In my view…. Reference a Cessna 170…..replacing the aft fuselage/empennage is a “repair”. Replacing the cabin section … where Cessna riveted that dataplate during original mfr….. means the cabin section should keep it’s original dataplate and identity… I.E. it received new fuselge, empennage, wings, and gear, etc. Pulling the dataplate off that cabin structure and riveting the dataplate from the damaged cabin section onto the replacement cabin …was an illegal activity.
I suspect that illegal activity was done because the “donor” cabin didn’t have complete records or had an ownership issue (perhaps an old unresolved Lien on it, etc.)….and the owner of the damaged airplane wanted to keep the identity of his airplane that now has a “donated” cabin. If so, THAT is EVIDENCE a fraudulent action has occurred.
This also can explain why I once had the opportunity to own an Ercoupe which was complete…except it’s dataplate was not installed in its’ baggage compartment bulkhead (like all Ercoupes)… but instead had a “loose” dataplate in the glove-box. I suspected the dataplate did NOT originate with that airframe. I declined to own it (despite its’ very attractive purchase price.)

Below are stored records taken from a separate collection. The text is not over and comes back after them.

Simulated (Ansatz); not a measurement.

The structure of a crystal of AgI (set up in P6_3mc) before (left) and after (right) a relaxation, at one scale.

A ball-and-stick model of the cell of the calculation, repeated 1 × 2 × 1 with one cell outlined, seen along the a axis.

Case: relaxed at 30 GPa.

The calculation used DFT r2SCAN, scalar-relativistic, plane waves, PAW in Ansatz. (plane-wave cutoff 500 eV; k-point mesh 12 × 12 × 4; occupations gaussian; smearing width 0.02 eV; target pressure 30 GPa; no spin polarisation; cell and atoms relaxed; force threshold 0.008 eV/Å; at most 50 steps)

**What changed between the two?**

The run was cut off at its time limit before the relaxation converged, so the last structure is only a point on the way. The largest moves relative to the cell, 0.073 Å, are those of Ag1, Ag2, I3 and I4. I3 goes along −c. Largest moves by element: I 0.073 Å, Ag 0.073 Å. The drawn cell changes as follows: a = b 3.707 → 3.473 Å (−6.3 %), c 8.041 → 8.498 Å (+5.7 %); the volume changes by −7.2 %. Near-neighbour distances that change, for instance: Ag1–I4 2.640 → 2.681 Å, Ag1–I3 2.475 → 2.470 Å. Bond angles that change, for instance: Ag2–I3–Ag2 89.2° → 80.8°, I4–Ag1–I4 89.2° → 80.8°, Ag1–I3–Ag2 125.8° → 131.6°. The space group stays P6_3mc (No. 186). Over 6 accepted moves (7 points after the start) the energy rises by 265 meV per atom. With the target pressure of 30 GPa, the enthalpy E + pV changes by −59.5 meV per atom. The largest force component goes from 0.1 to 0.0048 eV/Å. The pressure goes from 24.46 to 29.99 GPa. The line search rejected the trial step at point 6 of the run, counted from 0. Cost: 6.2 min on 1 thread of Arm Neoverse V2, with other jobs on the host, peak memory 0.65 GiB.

On a completely different airplane, an HS-125 which was from Sacramento and passing thru Austin on its way to a new owner in Ireland…. (I was hired to deliver it to Dublin)… The export C of A inspector noticed there was no dataplate on the cockpit vestibule (where British Aerospace nee’ Hawker-Siddeley always riveted them). The “aeroplane” had undergone a recent new interior refurbishment and when they installed new wood panelling where that dataplate normally lived… it had apparently been removed and lost. I contacted the interior shop and they’d scrapped all the old removed interior inlcuding that dataplate.
The company (BAe) field-rep was a very nice man (former Royal Marine who had been engineer on Mosquitos after WW2, named Maurice Helmore) who looked at me and said he could not approve the export of the aeroplane until that dataplate problem was resolved.
I went to a local jeweler and had them create a stainless steel dataplate about 3” X 4” and engrave upon it HS-125-400A, the serial, and the mfr’rs name “Hawker-Siddeley Aviation LTD.” ….and VOILA! …. we riveted it onto the vestbule bulkhead and I ferried that aeroplane to Dublin via Cleveland, Gander and the NAT….where the new owner looked it over, and then had me take it over to Bournemouth England for a new interior to HIS liking.
The British promptly cancelled that aeroplanes’ airworthiness….not for the dataplate….but for the fact it had a Solar APU installed under a U.S. STC… which the British did not like. BAe only approved of AirResearch APUs. The new owner had to shell-out another 100-Grand to convert the APU installation.
In THAT case, the mfr’s representative met the rule by authorizing a new dataplate which did NOT change the airframes’ identity….it merely met all the U.S. rules for export. (As long as it was on a U.S. registry that STC’d APU was “legal”….but when it changed registration to its’ new home in Ireland…it had to meet U.K. airworthiness which only approved the other APU.)